The question has been raised again and again: does the world exist independent of human thought, or does human thought modify the object to some extent? We have seen that there is a lot of difference created by the perceiving process, due to which an object appears to be desirable or otherwise. It becomes an object of like, dislike or neutrality on the part of people. If a person likes it, it is good. If a person does not like it, it is bad. In the case of a jivanmukta purusha, a realised soul, the thing is neither good nor bad. It has no value at all because he maintains a neutral position in respect of all things perceived on the background of universality of perspective.

Bhrānti svapna manorājya smṛtiṣ vastu mano mayam, jāgran manena meyasya na mano maya teti cet (26). It may be felt that, in the state of dream, the world of perception is entirely mental. We see it when we wake up. Is it the case with waking life also? Is the world that we see in front of us—these buildings, these hills and mountains, these things that we perceive with our eyes—also mental, or do things exist in themselves?

We have already tentatively answered this question. The substantiality and the basic neutrality of objects is God’s creation. The mountains do exist. They are not created by the mind of any person. The solar system exists. The rivers flow. People exist there, outside us. These are creations of God. But the attachments and emotional relationships which condition the perception of such impersonal objects of God’s creation are the jiva’s creation. The manner in which we look at a thing is not God’s creation. The thing itself is God’s creation, but the way in which we look at it is our creation. Therefore, here comes the distinction between an individual’s world and God’s world.

Does the world exist independently? Yes, it does exist, because it is Ishvara’s creation. But it has also another aspect, which is galvanised by the thought processes of the individuals when emotions and perceptual processes condition the object.

Bāḍhaṁ mane tu meyena yogāt syād viṣayā kṛtiḥ, bhaṣya vārtika kārābhyaṁ ayam artha udīritaḥ (27). Acharya Sankara is Bhasyakara, and Vartikakara is Sureshvara Acharya. Both these people held identical opinions in regard to this question of how the object is determined by mental processes.
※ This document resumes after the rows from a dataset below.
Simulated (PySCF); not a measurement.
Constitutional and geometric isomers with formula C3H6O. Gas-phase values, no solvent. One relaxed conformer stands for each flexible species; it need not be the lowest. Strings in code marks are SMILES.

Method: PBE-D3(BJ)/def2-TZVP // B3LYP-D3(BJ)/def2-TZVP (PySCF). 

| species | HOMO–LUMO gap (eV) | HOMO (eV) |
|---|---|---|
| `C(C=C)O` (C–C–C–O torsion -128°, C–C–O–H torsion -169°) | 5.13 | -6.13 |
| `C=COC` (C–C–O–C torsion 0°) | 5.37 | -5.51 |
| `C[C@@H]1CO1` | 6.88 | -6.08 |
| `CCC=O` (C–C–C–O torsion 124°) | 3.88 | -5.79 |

When the objects are perceived by the mind, they produce an impression on the mind. As the impressions are created, the mind cognises the object in terms of the shape that it has taken, on account of the impression created on it by the object. There is, therefore, a secondary kind of perception that the mind is having in respect of objects.

It is held that we do not directly see anything as it is in itself. All the objects of the world that are seen by us are coloured by our mental vrittis, just as the nature of the lenses in a pair of spectacles determines the way in which we see the object. If the lens is coloured, then we will see objects coloured; or the lens can be concave or convex. The lens can be broken or dented, or some sort of distortion can be there, and then we will see the object with ups and downs, etc., though the objects themselves are not accountable in terms of these distortions. The determining factor of the mind by the objects is in terms of the impression created by them—as in a photographic camera, an impression is created by the object outside, and a picture of it is visible there.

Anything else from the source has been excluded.